Cob Hill Church of Christ

By Ron Halbrook

In the foothills of the Appalachian Mountains, about 60 miles east of Lexington, sits Cob Hill, Kentucky. The eastern Kentucky towns of Irvine and Ravenna are about 13 miles from Cob Hill, on State Highway 52, which winds its way around the foot of the Hill. The area’s economy is based on farming (tobacco to sell, corn for local uses), oil, coal, and more recently factories. Some folks on Cob Hill work as far away as Mt. Sterling, Lexington, and other surrounding places. Driving up Cob Hill is something like riding the Incline at Lookout Mountain, Chattanooga. Tennessee, with the added attraction of curves; the community is necessarily on top of Cob Hill. A faithful church meets here in the midst of nature’s beautiful setting, where a person can almost touch the stars at night.

When Brother Clinton Patrick came to Cob Hill from Miller’s Creek at age 9, in 1912, the church had already been planted. The log building they were meeting in at that time was also used as a  schoolhouse. One of the earliest preachers Brother Patrick heard on the Hill was Pete Leggs. With the discovery of oil came false teachers, the Odd Fellows and related lodges, and other weakening influences; the church declined.

Other men who came to Cob Hill proclaiming the gospel in the early days included Lloyd Martin and “Uncle” Green Hall. Brother Hall left the Christian Church and would not stay around anyone playing a musical instrument under any circumstances. His son George also preached but was weak about accepting exchange offers to preach at union meetinghouses, with the understanding that some denominational preacher would then speak where the brethren assembled. Sam Estes is remembered for never preaching without a plug of tobacco in his mouth–preachin’ and spittin’– though it is hoped other, better influences followed his work as well! Tom McCoy labored among the brethren for about a year. But, perhaps most interesting was another who appeared to be like Melchisedec, “without genealogy, having neither beginning of days nor end of life.” In the 1920’s, a Dutchman showed up preaching, but no one could find out where Leo W. Waggner came from. This being the days of the revived form of the Ku Klux Klan, Waggner was suspected as being a Catholic spy. If he was, his disguise was perfect because he opposed the Roman Pope in his sermons as strongly as he opposed “praying through” for salvation. When he disappeared without a trace, rumors claimed he ran off after robbing a post office, or was murdered for a few dollars, or was “put away” for spy activities on behalf of Catholicism. William M. Warner also preached in the 20’s, but later defended instruments in worship.
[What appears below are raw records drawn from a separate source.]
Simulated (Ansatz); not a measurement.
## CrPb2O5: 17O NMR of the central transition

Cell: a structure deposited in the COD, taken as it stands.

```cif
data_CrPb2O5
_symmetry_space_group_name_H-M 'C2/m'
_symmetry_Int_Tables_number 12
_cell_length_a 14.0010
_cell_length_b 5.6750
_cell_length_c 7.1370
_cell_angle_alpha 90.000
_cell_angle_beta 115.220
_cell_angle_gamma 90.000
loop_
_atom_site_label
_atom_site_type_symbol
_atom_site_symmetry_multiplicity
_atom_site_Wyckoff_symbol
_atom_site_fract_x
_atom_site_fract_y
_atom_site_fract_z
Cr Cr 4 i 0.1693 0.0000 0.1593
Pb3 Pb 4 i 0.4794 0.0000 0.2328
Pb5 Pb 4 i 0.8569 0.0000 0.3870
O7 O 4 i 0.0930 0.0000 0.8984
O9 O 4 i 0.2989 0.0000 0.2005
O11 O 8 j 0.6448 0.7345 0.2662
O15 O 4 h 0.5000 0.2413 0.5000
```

During World War II, “certain men crept in unawares” sowing the seeds of premillennialism. Jim Forrester, who “brothered” the denominationalists, labored to establish this doctrine. Others during the 1940’s included a Baber, and Burt Martin. All these could be expected to oppose “movie going,” but not the traditions of men in religion. The aged John M. Stuart, known as “Mat,” sometime preached on the Hill; though not millennial, he tried to plant the no-class position. As the millennialists gained ascendency, the Patricks began worshipping with the new church in West Irvine in the 1950’s. Also, the millennialists had not liked brother Patrick inviting Henry S. Ficklin of Owingsville to preach, nor was Brother Ficklin’s opposition to tobacco ever appreciated on the Hill.

Alvin Holt’s successful tent meeting at West Irvine had established the work there. But it was not long until the influence of men like Basil Overton and W.L. Totty helped carry the church into institutionalism, in spite of labors by Houston Gately and others. Brethren began meeting again on the Hill, not with the millennialists this time, but in Lloyd Hall’s (grandson of “Uncle” Green) store house. Houston Gately and his father Jesse labored among the brethren, and Howard See came from Lexington to help when he could.

In the 60’s and 70’s, the work has continued with a new meetinghouse and regular or semi-regular preaching by Sam Watkins, Paul H. Grimes, Dorsey and his son Freddy Galbreath, and recently Bob Blevins sharing the load with Bill Cameron. Meetings have been held by Robert Dillinger (cousin of the notorious criminal John, and pallbearer at his funeral), Bob Crawley, Bobby Witherington, Paul K. Williams, Harry L. Lewis, Neil Mohon, Paul Earnhart, Ron Halbrook, and others. Though Baptist, Methodist and Christian churches are strong in this area, so-called Pentecostalism is dominant. Attendance among the brethren numbers 30-40, with meetings on Sunday at 9:55 a.m., 10:30 a.m., and 6:00 p.m. There have been at times study and singing on Saturday evening and Wednesday evening services. A good training class has been conducted and four or five gospel meetings are held each year.